Need help with data science or mathematical modeling? I do consulting work in Norway. Read about my previous work experience and reach out to me for more information.

Project money allocation

30. September 2022
#optimization

Suppose a government agency has a total budget of \(B\) dollars. The agency wants to allocate this budget to several projects. The projects are indexed by \(i\). Each project has a claim to a certain percentage of the budget, and \(d_i\) indicates the distribution of the total budget \(B\) over each individual project \(i\). The values \(d_i\) are relative numbers (percentages).

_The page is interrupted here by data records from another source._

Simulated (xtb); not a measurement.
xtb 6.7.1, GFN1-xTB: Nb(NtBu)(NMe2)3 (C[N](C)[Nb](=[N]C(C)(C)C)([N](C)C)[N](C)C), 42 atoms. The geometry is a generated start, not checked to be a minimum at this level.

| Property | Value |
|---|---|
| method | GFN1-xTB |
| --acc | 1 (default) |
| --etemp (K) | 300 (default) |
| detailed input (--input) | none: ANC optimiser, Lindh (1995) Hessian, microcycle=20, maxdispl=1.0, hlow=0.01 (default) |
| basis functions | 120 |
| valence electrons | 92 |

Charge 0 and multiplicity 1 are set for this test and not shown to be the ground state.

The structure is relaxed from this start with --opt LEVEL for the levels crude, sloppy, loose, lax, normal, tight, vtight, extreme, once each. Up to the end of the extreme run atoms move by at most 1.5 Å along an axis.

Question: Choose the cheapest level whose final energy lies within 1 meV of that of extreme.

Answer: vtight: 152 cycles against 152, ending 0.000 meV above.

Let’s look at a simple example to concretize the problem.

In the figure below, the total budget is \(B = 100\). Project 1 has a claim of \(d_i = 5 \%\) of the budget \(B\), project 2 has a claim of \(d_i = 15 \%\) of the budget \(B\), project 3 has a claim of \(d_i = 30 \%\) of the budget \(B\) and project 4 has a claim of \(d_i = 50 \%\) of the budget \(B\).

The solution is simple: project \(i\) gets allocated \(p_i \times B\).

Now let us complicate the problem slightly. Each project may have remaining funds \(r_i \geq 0\), perhaps from the previous year. These funds cannot be re-allocated to a different project.

The figure below shows the same problem, but \(r_1 = 15\) and \(r_3 = 20\). Notice that the values \(d_i\), represented in the figure using black dots, do not sum to \(100\). This does not matter since they are relative sizes (percentages) and can be scaled however we like.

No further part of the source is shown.